Though they returned to the playoffs in 2004, 2005 and 2006, what had seemed a dynasty-in-waiting never again made it back to the Western Conference Finals.

Pollard was traded after the 2003 season. He won a championship ring with the 2008 Boston Celtics, and retired at the end of that year.

“I wear [my championship ring] for all the teams that I thought should’ve won a championship and didn’t,” he said. “From my college team at Kansas to the Kings. I wear it and ... consider it a Celtics/Kings championship ring.”
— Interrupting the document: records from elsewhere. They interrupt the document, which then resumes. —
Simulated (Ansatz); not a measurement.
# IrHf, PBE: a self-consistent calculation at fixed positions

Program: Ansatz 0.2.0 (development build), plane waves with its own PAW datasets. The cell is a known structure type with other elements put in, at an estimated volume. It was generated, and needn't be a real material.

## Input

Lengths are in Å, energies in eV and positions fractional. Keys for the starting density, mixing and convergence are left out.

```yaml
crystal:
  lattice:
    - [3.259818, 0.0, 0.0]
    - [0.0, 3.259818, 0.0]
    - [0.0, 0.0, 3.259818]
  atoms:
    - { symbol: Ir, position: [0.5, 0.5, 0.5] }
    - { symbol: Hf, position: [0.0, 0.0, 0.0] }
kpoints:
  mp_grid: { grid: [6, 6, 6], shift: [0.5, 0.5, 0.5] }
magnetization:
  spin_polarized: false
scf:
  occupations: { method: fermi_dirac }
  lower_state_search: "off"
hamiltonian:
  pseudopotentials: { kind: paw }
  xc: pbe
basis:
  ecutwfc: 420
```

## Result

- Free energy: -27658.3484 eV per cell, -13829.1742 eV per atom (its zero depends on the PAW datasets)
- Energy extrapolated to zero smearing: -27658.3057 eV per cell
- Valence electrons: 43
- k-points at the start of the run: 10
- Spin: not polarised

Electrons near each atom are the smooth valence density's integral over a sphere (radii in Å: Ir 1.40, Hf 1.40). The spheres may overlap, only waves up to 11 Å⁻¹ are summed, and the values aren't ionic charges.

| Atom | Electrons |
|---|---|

As far as the referees of the infamous Game 6, Dick Bavetta is now 72 years old and is still reffing NBA games. He broke the record for most games worked by an NBA official in 2006. Bob Delaney left the NBA in 2011 and wrote a book in 2008 about his years as an undercover officer in the New Jersey state police investigating the mob. Ted Bernhardt left the NBA in 2006 and was arrested in 2010 for causing a disturbance at a former girlfriend’s house. According to his Facebook page, he is working on a book entitled Honest to a Fault.

After being arrested in 2007, Donaghy—who now writes for the gambling picks site Sports Connection Wins—pled guilty to two felony charges of conspiracy. In 2008, during his sentencing, Donaghy’s allegations regarding the NBA and the 2002 Western Conference Finals were released through his lawyers in a filing. It claimed two of the three officials of Game 6 intentionally altered its outcome, which became a national frenzy – respected Washington Post columnist and ESPN commentator Michael Wilbon wrote that “I still consider [Game 6] the single worst-officiated game in the 28 years I’ve been covering professional basketball. It was egregiously, embarrassingly bad … Stern and the NBA had better deal with it quickly, lest they appear completely unaware of a condition that will threaten the credibility of the league.”

Even Jackson, speaking in 2008—after Donaghy’s court claim, said bad calls went both ways, and he just wanted to move on: "There's a lot of things going on in these games and they're suspicious, but I don't want to throw it back to there."

“We all think that probably referees should be under a separate entity than the NBA entirely,” Jackson said, “But I don't think that's going to happen."